Yemen's military hit suspected al-Qaida hideouts Thursday and targeted a gathering of top militant leaders, possibly killing a radical cleric linked to the U.S. Army major accused of the Fort Hood mass shooting, in strikes carried out with U.S. intelligence help, officials said.
At least 30 militants were believed to be killed in the second such strike in a week. Pentagon officials could not confirm Thursday whether U.S.-born radical cleric Anwar Al-Awlaki was killed in the strike.
Al-Awlaki was born in New Mexico and attended Colorado State University in Fort Collins, Colorado, before moving in 2002 to Yemen. The imam reportedly corresponded by e-mail with Maj. Nidal Malik Hasan, who is charged with killing 13 people at Fort Hood, Texas, last month.
Along with Al-Awlaki, the top leader of al-Qaida's branch in Saudi Arabia and Yemen, Naser Abdel-Karim al-Wahishi, and his deputy Saeed al-Shihri were also believed to be at the meeting, the Yemeni Embassy in Washington said in a statement. The strike "targeted scores of Yemeni and foreign Al-Qaeda operatives," the Yemeni embassy said. Al-Wahishi, al-Shihri and al-Awlaki "were presumed to be at the site," it said.
Hasan has been charged with 13 counts of premeditated murder in the Nov. 5 shooting spree on the Texas post. It was the worst mass killing on a U.S. military base and also left more than two dozen people wounded.
The newly aggressive Yemeni campaign against al-Qaida is being boosted by a heavy dose of American aid, a reflection of Washington's fears that the terror network could turn this fragmented, unstable nation into an Afghanistan-like refuge in a highly strategic location on the border with oil-rich U.S.-ally Saudi Arabia.
The Pentagon recently confirmed it is has poured nearly $70 million in military aid to Yemen this year _ compared to none in 2008. The U.S. military has boosted its counterterrorism training for Yemeni forces, and is providing more intelligence, which probably includes surveillance by unmanned drones, according to U.S. officials and analysts.
The result appears to be a sharp escalation in Yemen's campaign against al-Qaida, which previously amounted to scattered raids against militants, mixed with tolerance of some fighters in return for vague promises they would avoid terror activity.
The United States has been pressing Yemen for well over a year to take tougher action against al-Qaida, which has steadily been building up its presence in the country.

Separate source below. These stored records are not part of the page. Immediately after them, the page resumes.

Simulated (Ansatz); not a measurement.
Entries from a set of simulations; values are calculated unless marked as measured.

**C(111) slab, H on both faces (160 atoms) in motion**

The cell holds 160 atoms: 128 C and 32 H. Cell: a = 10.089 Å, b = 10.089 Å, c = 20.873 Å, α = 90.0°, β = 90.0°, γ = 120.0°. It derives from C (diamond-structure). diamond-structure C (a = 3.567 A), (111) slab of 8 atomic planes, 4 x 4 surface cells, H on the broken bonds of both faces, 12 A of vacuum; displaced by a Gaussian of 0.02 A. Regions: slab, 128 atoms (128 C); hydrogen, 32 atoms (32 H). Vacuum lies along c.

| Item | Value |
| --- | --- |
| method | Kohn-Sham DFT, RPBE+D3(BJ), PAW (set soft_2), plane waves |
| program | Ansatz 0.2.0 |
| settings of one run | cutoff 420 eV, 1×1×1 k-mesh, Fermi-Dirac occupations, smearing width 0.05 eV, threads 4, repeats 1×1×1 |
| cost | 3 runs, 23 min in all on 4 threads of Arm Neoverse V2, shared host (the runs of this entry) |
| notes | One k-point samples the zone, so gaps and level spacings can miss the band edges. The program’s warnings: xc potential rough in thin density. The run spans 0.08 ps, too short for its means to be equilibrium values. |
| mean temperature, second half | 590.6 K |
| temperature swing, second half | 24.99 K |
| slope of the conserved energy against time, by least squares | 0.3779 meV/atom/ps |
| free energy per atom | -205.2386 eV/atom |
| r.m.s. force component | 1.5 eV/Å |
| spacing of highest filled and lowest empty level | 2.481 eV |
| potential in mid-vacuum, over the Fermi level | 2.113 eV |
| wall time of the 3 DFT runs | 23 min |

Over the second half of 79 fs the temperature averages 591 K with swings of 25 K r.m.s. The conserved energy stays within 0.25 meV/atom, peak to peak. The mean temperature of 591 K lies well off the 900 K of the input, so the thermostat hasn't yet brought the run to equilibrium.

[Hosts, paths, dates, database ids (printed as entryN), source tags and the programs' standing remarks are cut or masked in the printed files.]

Yemen's government, which has little control outside the capital, has been distracted by other internal problems. It is fighting a fierce war against Shiite rebels who rose up in the north near the border with Saudi Arabia, and Saudi forces have gotten directly involved, battling rebels who have crossed over into its territory.
Aboard Air Force One as President Barack Obama headed to Hawaii, Obama spokesman Bill Burton told reporters: "As we've said previously, the president supports the government of Yemen in their efforts to take out terrorist elements in their country. We continue to support those efforts."
When asked if the U.S. knew this was coming, Burton replied, "I'm not going to comment on those reports."
In the pre-dawn operation, Yemeni warplanes hit what officials called a gathering of senior al-Qaida figures in Rafd, a remote mountain valley in eastern Shabwa province, sparsely populated by small tribal villages, often little more than a collection of tents.
Shabwa is one of three provinces where al-Qaida is believed to have been increasingly gaining refuge among tribes discontent with the San'a government.
Earlier Thursday, Yemen's deputy defense minister, Rashad al-Alaimy, told parliament that three important leadership members were killed, but he did not identify them. He said the strikes were carried out "using intelligence aid from Saudi Arabia and the United States of America in our fight against terrorism."
Mohamed Al-Maqdeshi, head of security in Shabwa, told reporters a number of leaders were killed, but could only confirm a midlevel figure, Mohammed Ahmed Saleh Omair.
Yemeni officials have said previously that al-Wahishi and most al-Qaida leaders are based in the eastern province of Marib, where tribal enmity against the government is strong and authorities have little entry.
A Rafd resident, Awad al-Daghary, told The Associated Press by telephone that bearded al-Qaida fighters brought the bodies of Omair and three others killed in the strike to al-Daghary's tribe for burial. Two of the bodies were of members of the tribe who had run off to join al-Qaida, he said.
Further strikes Thursday targeted al-Qaida hideouts on the border between Shabwa and neighboring Abyan province, the Supreme Security Committee said in a statement. The committee, headed by President Ali Abdullah Saleh, oversees operations by the military and security forces.
In a separate operation, 25 suspected al-Qaida members were arrested Wednesday in San'a, the Interior Ministry said. Security forces set up checkpoints in the capital to control traffic flow as part of a campaign to clamp down on terrorism.
The operations were carried out after security officials received information about al-Qaida plans to carry out suicide attacks in the capital San'a against the British Embassy and foreign schools, said Al-Alaimy, the deputy defense minister.